Character usage (original) (raw)
Find non-ASCII characters used by a given language, or languages that use a given non-ASCII character. While largely correct, the information may not all be 100% reliable. Please read the notes below. Click on green characters to learn what they are.
Usage notes
Updated Sun 21 Jul 2019 • tags counterstyles, scriptnotes, apps
This page allows you to track the correspondences between languages and non-ASCII Unicode characters. It isn't claimed that this list is exhaustively correct, so you should treat it as an approximation. Much of the initial information was derived from CLDR and/or the Unicode site's UDHR transcripts. However, languages that cite GitHub in the list of sources are generally more reliable, since they are based on research.
To note:
- ASCII characters are ignored.
- Characters listed after a + sign are infrequently used.
- Where CLDR and UDHR are the primary sources, auxiliary characters from CLDR are shown as 'infrequent'. Every character that appears in a UDHR transcription is shown.
- Characters shown for a language include all characters produced by applying uppercase, lowercase, NFC, and NFD to the set of characters attributed to that language.
- As mentioned above, the data is expected to be largely correct, but not 100%. Note that CLDR source data is often not completely correct. In particular, data that is based on UDHR alone may be missing characters, just because they don't occur in that text (especially for scripts with a large syllabic repertoire). So the data should be treated with care. However, the data should be mostly correct, and I intend to fix it where errors come to light.

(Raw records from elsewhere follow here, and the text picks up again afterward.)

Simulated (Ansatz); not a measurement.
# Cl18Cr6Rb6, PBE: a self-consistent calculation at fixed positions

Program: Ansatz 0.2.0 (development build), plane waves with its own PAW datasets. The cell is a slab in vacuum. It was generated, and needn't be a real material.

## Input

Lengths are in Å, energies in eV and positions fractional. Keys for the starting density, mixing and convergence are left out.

- The Native speakers row or column indicates the estimated number of native speakers for all the languages listed, in order to give a rough idea of the prevalence of that character. It doesn't represent the number of people who speak it as a second language, and often that is a multiple of the native speaker total. However, this number also represents speakers rather than literate users, so they are potential users of the character. Depending on the language, therefore, the figures may be low or at least conservative for speakers of many languages, and possibly high for speakers of some languages (typically small languages, or when using an alternate orthography).
- Chinese languages, Japanese, and Korean are not listed.
Tips:
- Mouse over the characters displayed to see their Unicode code point value and name. The icon allows you to view the characters on that row in a variety of other apps. The icon copies the characters on that row to the clipboard.
- If you don't have fonts for all the characters displayed, click on Convert to images. You can also change the font to one you have on your system, using the Change font to: control.
- The line that starts with Non-ASCII character count allows you to copy or share a list of all characters other than those that are infrequent or deprecated. Click on the relevant icon.
- The control Find by typing allows you to type in a name, or part of a name, of a language in order to find an option. Select the language you want from the suggestions offered. To see all options, just empty the box. (In Firefox you'll need to hit return again after selecting an item from the list of alternatives.)
- When adding characters to the Look up characters field, you can add Unicode code point numbers with space to either side, or escapes. For example, for આ any of the following escapes will work:
આ \u0A86 \u{A86} \0A86 U+0A86 0xA86
. No extra space is needed between escapes, and supplementary characters work too. - After you have generated a list of languages that use a given character, if you click on a language name then details for that language will be displayed above.
- To compare lists of characters, copy one set to the left box under Compare lists, and the other to the right box, then click on Compare. If both boxes are identical there will be no output, but if there are differences they will be displayed below the boxes.
- You can automatically display data via the URL. For example, try the following:
https://r12a.github.io/app-charuse/?language=vi
https://r12a.github.io/app-charuse/?charlist=đỹã
https://r12a.github.io/app-charuse/?script=devanagari
Sources:
- CLDR: https://www.unicode.org/cldr/charts/latest/summary/root.html
- UDHR: http://unicode.org/udhr/translations.html
- GitHub: mainly the articles under the heading "Script Notes" at https://r12a.github.io/scripts/index.html#scriptnotes.
To do:
- Add a graphic to show the number of speakers using a rectangle that grows with population.
- Show character names in HTML rather than tooltips when doing mouseover?
- Add symbols in the relevant block that are not included in the list? (Useful for checking the data.)
- Allow multiple regions per language for things like English, Spanish, Portuguese, etc.?